The broadest takeaway from these letters is they’re all exercises of the committee’s oversight function. They don’t suggest any legislative agenda. This isn’t surprising. Many bills in the last Congress were close to passing (including one to limit self-preferencing by tech platforms), and apparently had the votes to pass. Yet they were kept bottled up by the legislative leaders of both parties, including most disturbingly Democrat Chuck Schumer in the Senate. If legislation couldn’t pass under those ideal conditions, it’s not likely to be a priority today.

So oversight it is for the House Republicans.

The letters propose numerous areas for GOP oversight action. These begin with substantive concerns and perhaps just as important to the new majority, a list of concerns about the internal procedures of the antitrust agencies. The letters also signal something about the committee’s emotional attitude toward the agencies.

The letters flag three areas of substantive concern.

The first issue out of the box, in the Feb. 14 letter, involved the FTC’s proposed rulemaking to limit the use of noncompete clauses. A pantheon of senior GOP congressmen (Jordan, Massie, Darrell Issa, and Scott Fitzgerald) questioned the logic of this rule, particularly in the broad form originally proposed. If noncompetes are voluntarily agreed to by the parties, why should they be presumptively questioned? And even if noncompetes are thought to be not really voluntary on the part of the employees involved, how does that fact make them questionable in antitrust terms? The FTC may think that unequal bargaining power makes these agreements “exploitive and coercive,” but what is the limit to that principle? Almost all bargaining is “coercive” in some degree.

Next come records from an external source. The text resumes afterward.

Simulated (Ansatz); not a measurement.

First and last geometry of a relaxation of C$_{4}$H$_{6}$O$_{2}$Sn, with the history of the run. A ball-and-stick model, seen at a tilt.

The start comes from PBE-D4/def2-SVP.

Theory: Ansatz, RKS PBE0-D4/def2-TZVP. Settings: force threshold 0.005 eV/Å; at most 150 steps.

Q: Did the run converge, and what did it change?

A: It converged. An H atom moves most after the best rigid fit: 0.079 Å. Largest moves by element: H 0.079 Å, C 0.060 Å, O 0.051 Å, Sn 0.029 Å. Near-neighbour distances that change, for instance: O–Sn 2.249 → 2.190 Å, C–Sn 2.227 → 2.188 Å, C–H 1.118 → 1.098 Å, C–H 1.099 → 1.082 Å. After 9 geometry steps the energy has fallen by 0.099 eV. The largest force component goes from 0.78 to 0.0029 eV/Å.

Beyond this, the GOP congressmen questioned whether the agency is authorized to conduct competition rulemaking in the first place.

The second area of concern involves merger policy. GOP congressmen wrote to Chair Khan on March 9 and April 5 to suggest the agency was improperly pursuing social goals. They said the FTC was wrongfully departing from the consumer welfare standard in merger analysis, especially as that standard should be understood as comprehensively considering quality and innovation as well as price. They added the agency was excessively hostile toward mergers by being too skeptical about possible efficiencies and insufficiently aware that the mechanism behind funding many startups was the hope of eventually being bought out.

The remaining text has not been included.